What is Your Website’s Bounce Rate?

Bounce Rate image with Laptop

What is Bounce Rate?

Bounce rate is the percentage of visitors that land on your website but decide to leave before viewing a second page.

A high bounce rate could be from an expected event (did you answer a question?), or it can mean you are not communicating enough information to a potential visitor. Anything in the 45-55% range could be considered good for the “average” website, in excess of 70% might be a concern. A bounce rate lower than 45% indicates that you are keeping your visitor’s attention. 26-40% is what most analysts would consider an optimal bounce rate, keeping in mind that every website’s targets and needs vary.

With the help of your SEO team and Google Analytics, you can see what most of your visitors are doing on your site. Look carefully at the pages with the biggest exit rates. If it’s the “Thank You” page after a contact submission, that’s great. If it is your introductory (usually home) page, maybe you need to look deeper into the content you are offering.

Some key steps to look into regarding your bounce rate:

  • Slow page speed
  • Low-quality content (including Titles and Headlines)
  • Poor UX (user experience)
  • Blank pages, technical errors, unnecessary plug-ins
  • Pages that aren’t mobile-friendly or popups (what is this, 2008?)
  • Is your Google Analytics set up correctly?

An SEO page analysis can help you determine your weak spots, and give you ideas for content, backlinks, strategy, UX (user experience). Some experts believe that external backlinks and citations are the most important, and others (like myself) say nothing is more important to your visitors than your own on-site content. Any SEO plan should include both.

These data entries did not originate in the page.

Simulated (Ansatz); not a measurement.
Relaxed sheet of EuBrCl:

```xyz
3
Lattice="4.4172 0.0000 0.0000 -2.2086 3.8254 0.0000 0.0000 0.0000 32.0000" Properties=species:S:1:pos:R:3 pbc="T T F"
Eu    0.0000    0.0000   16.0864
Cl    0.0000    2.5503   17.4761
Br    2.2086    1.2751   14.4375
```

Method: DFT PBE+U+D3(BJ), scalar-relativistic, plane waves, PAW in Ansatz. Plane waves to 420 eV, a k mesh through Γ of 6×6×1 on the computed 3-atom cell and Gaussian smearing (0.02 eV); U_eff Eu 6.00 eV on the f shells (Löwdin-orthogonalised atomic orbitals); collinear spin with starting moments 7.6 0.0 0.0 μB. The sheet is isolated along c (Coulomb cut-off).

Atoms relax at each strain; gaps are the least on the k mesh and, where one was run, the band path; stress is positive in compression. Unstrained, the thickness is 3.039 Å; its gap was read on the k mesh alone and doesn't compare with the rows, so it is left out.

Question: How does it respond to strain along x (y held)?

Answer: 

Although not a direct part of your SEO, your Meta Description is what a searcher sees under your page link in a Google search. If you don’t have one, Google will write one for you. If Google’s description is way off-base, you really need to look at your content. Google may also rewrite your Meta Description; another chance to see what Google thinks your page is about. That helps your click-through rate, which is even more important than your bounce rate.